Dr. Albert Mohler, Jr., president of The Southern Baptist Theological Seminary, called Bell a "master communicator" but stated that his argument "alienates love from justice and holiness."

"Bell wants to rescue God from any teaching that his wrath is poured out upon sin and sinners, certainly in any eternally conscious sense," Mohler wrote following the release of Love Wins.

"But Bell also wants God to vindicate the victims of murder, rape, child abuse, and similar evil. He seems not to recognize that he has undercut his own story, leaving God unable or unwilling to bring true justice."

Derek Tidball of the U.K.-based Evangelical Alliance said that Bell's book is "theology lite" and pointed out that it "ducks some hard issues while firing out a lot of questions."

"God's wrath, and His holiness, is touched on only very inadequately and insubstantially," Tidball argued. "He (Bell) says the sacrificial understanding of the cross belongs to a primitive cultural world we no longer inhabit, so he sidesteps a key understanding of the cross."

Graham reserved harsher words for Bell in 2011, calling him in a Fox News interview a "heretic" and a "false preacher."

Still, Bell has insisted that he is not disputing the existence of Hell.
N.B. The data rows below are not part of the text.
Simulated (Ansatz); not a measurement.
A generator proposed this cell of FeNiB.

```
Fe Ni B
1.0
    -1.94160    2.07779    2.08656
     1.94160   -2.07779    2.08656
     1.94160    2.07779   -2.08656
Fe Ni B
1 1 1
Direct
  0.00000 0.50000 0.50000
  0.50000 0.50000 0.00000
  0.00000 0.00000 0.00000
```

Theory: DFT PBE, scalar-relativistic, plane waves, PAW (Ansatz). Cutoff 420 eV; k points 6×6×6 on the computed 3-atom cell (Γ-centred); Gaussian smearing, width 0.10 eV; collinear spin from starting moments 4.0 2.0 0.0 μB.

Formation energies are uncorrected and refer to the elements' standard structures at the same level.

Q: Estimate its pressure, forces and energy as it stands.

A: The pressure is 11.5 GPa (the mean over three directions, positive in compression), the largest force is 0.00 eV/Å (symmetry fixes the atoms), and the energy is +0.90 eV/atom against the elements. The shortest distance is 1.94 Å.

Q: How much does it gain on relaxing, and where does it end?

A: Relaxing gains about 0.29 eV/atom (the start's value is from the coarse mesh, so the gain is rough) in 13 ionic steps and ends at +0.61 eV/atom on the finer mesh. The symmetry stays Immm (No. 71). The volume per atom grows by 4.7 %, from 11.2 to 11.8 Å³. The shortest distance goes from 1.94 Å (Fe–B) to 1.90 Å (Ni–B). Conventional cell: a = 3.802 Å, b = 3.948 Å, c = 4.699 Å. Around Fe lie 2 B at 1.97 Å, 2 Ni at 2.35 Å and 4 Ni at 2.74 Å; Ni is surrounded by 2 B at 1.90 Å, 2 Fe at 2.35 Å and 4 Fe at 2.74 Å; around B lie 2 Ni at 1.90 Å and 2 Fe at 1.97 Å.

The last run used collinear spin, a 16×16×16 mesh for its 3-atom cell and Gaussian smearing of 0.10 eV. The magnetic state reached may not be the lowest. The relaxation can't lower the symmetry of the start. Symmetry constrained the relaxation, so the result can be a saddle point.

"I believe in Hell now, I believe in Hell when you die," the former pastor told The Washington Post in 2011. "I believe God gives people the right to say no, to resist, to refuse, to reject, to cling to their sins, to cling to their version of their story.

"So the Bible, there's a whole chapter in the book about Hell, and I think we should take Hell very seriously. I think it exists, and so, there being no Hell isn't something that I believe," he clarified.